Credit: ESA/IPEV/PNRA-C. Dangoisse

Just as the arrival of a new raid is a celebration, each landing of a plane is a highlight. The station becomes a control tower and warnings to stay off the grounds are issued via the intercom. There is no dedicated “air traffic” crew. Instead, the IT and radio team must learn the basics about flight navigation. Concordia is definitely a great opportunity to become multifunctional.

I love watching a tiny dot on the horizon slowly transform into fuselage and wings, and observe the plane’s bumpy slide onto the snow-covered taxiway. Around the middle of the runway, the pilots veer at 90° and glide in between the summer camp and tents, sending flurries of snow over the buildings. The gas pump is located right next to the station so the planes actually come very close. Almost everyone goes out to watch and to get a sprinkling of snow!

As soon as the plane comes to a stop there is an outbreak of feverish activity on all sides: between newcomers getting off the plane, people greeting them, others who stand ready with skidoos to unload the plane as quickly as possible, technicians who immediately refuel the plane and keep the engines warm, or protect them depending on whether or not the plane is staying overnight, personnel eagerly awaiting material, and pretty much all of us hoping for a few treats, there is something for everyone!

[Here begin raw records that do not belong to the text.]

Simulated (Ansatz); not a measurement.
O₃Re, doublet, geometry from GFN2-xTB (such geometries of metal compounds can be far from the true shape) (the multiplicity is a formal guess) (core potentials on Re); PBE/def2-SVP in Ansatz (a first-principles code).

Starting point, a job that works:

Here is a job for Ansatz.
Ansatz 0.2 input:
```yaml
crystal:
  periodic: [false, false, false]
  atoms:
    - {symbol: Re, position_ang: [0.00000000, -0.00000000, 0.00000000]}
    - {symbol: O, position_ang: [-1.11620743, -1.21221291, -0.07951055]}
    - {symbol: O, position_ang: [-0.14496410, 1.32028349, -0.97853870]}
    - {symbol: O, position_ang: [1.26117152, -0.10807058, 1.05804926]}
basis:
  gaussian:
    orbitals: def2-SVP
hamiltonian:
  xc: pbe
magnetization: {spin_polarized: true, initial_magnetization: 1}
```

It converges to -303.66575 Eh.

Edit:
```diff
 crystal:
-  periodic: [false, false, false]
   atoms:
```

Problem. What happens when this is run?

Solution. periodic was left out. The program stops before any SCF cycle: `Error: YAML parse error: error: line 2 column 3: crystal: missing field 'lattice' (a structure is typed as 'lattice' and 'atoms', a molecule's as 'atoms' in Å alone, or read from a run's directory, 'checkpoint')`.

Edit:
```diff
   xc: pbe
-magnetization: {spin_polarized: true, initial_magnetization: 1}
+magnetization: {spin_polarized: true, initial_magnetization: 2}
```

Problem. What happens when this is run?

There is such enthusiasm that often the crates get carried away before you have had time to peak into them. But what a wonderful surprise when, at the next meal, you discover some kiwis, pears or avocados.

Super pilots

Credit: ESA/IPEV/PNRA-C. Dangoisse

Two kinds of planes can land at Concordia: the Basler (DC3), and the Twin otter (DHC-6), which must stop at midpoint to refuel. “Midpoint” is, simply put, a few barrels of fuel in the middle of nowhere, next to the raid track, between Concordia and Prud’homme.

The pilots and co-pilots try to get as much rest as they can in-between their flights, but we do get a few chances to speak with them and hear all about their summer campaign and the other stations. This is how I learn that the pizza at the US station McMurdo is the best in Antarctica.

The pilots are obviously extremely competent and experienced in flying in unique environments. They must land on ice, take off at high altitude, and operate complex machines in extreme temperatures and on a continent where the sky and snow-covered ground often blur into one.

One of the most renowned Captains is Jim Haffey, whom everyone talks about with reverence. Jim and his crew are the last people we see before the beginning of our winter-over. With the Basler, they bring us the last delivery of fresh food for the next nine months, a few days after the last summer campaigners have left.